The production of goods and services generates pollution through production processes and through the energy consumption required in production. The cumulative pollution emitted through the entire chain of production, starting from resource extraction to final sale, is said to be “embodied” in that product. If the product is further traded across national borders, then this is “pollution embodied in trade”.
The concept of pollution embodied in trade shares many characteristics with material flow analysis. In traditional material flow analysis the physical flow of the material of interest, iron for example, is traced around the globe. For pollution embodied in trade, the pollutant is not physically a part of the traded product, but rather the pollution emitted in the production of that product. Consequently, some published research refers to “hidden” or “virtual” flows of pollution.
The main method for calculating emissions embodied in trade is input-output analysis. Input-output analysis originated in economics and is a widely accepted method for analyzing the interconnections between different economic sectors. For calculations of pollution embodied in trade, the standard input-output model must be generalized into a multi-regional model to account for the different production technologies in different countries. The main methodological issue for pollution embodied in trade is linking the input-output data from different countries through trade statistics.
The calculation and analysis of the pollution embodied in trade is useful in many areas of environmental system analysis. Pollution embodied in trade gives a good measure of how consumption choices in one country effect the environment in other countries. It also can demonstrate a quantitative change if countries increasingly shift polluting production off-shore while pursuing a less polluting knowledge-based domestic economy. These applications are particularly relevant for addressing the connection between trade and the environment.

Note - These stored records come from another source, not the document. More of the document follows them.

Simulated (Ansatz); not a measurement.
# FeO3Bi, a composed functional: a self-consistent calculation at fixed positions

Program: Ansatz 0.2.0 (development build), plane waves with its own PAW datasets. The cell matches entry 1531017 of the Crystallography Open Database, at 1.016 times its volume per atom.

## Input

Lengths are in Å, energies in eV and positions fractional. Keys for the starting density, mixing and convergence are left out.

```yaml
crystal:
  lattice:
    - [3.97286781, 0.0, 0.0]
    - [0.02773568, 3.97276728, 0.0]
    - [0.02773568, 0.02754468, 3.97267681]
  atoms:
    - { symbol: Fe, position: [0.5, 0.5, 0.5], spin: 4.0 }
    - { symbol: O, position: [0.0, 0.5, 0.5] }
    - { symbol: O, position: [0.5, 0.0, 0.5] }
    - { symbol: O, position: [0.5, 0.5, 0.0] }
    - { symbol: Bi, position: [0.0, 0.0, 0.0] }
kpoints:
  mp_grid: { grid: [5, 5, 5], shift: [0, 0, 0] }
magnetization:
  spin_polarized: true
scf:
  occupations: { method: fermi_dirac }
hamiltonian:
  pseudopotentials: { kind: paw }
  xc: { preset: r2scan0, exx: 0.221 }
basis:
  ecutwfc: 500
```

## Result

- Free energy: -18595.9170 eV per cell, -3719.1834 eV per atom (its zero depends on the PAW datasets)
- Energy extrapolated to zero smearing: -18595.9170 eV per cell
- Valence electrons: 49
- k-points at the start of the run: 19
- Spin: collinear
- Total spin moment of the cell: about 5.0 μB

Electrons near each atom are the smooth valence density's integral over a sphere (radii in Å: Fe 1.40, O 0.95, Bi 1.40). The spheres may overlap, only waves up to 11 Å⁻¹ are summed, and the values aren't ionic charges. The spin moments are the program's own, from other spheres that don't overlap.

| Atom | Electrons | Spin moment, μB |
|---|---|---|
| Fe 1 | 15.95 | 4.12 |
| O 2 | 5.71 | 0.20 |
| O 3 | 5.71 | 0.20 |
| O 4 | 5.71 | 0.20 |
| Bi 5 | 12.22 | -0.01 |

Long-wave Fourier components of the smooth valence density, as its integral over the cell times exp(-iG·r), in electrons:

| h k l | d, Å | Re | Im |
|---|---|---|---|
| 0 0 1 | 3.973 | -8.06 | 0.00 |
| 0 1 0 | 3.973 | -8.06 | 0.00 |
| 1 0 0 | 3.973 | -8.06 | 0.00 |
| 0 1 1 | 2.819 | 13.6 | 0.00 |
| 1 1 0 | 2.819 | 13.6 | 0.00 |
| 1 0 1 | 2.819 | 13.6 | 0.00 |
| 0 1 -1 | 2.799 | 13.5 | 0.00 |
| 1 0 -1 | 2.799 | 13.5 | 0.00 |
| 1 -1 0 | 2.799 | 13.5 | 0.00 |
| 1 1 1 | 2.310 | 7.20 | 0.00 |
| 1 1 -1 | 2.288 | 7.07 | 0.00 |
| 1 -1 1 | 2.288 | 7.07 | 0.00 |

There are many avenues for incorporating pollution embodied in trade into environmental policy. Some have argued that adjusting national emission inventories, such as in the Kyoto Protocol, by the pollution embodied in trade is a fairer method of allocating responsibility for pollution. The current production-based emission inventories include all pollution emitted within national territories, while the consumption-based emission inventories take the production-based inventories, subtract the pollution embodied in exports, and add the pollution embodied in imports. Consumption-based inventories can also be used to identify environmentally preferable places to locate production. By calculating the pollution embodied in trade per unit of product produced it is possible to identify which regions have an environmental comparative advantage in production. As an example, in many cases it is possible to locate pollution-intensive production near clean energy sources. Conceptually, this approach attempts to use trade as a means of reducing global environmental impacts.
Examples of Policy Applications
A consideration of the pollution embodied in trade is useful in many areas of environmental policy. However, the policy implications may differ depending on whether the pollutant has a local or a global impact. For instance, global pollutants impact everyone on the globe, while local pollutants may affect only a region or small community. Additionally, some ecosystems might be more resilient to certain local pollutants compared to others.
Is trade good or bad for the environment?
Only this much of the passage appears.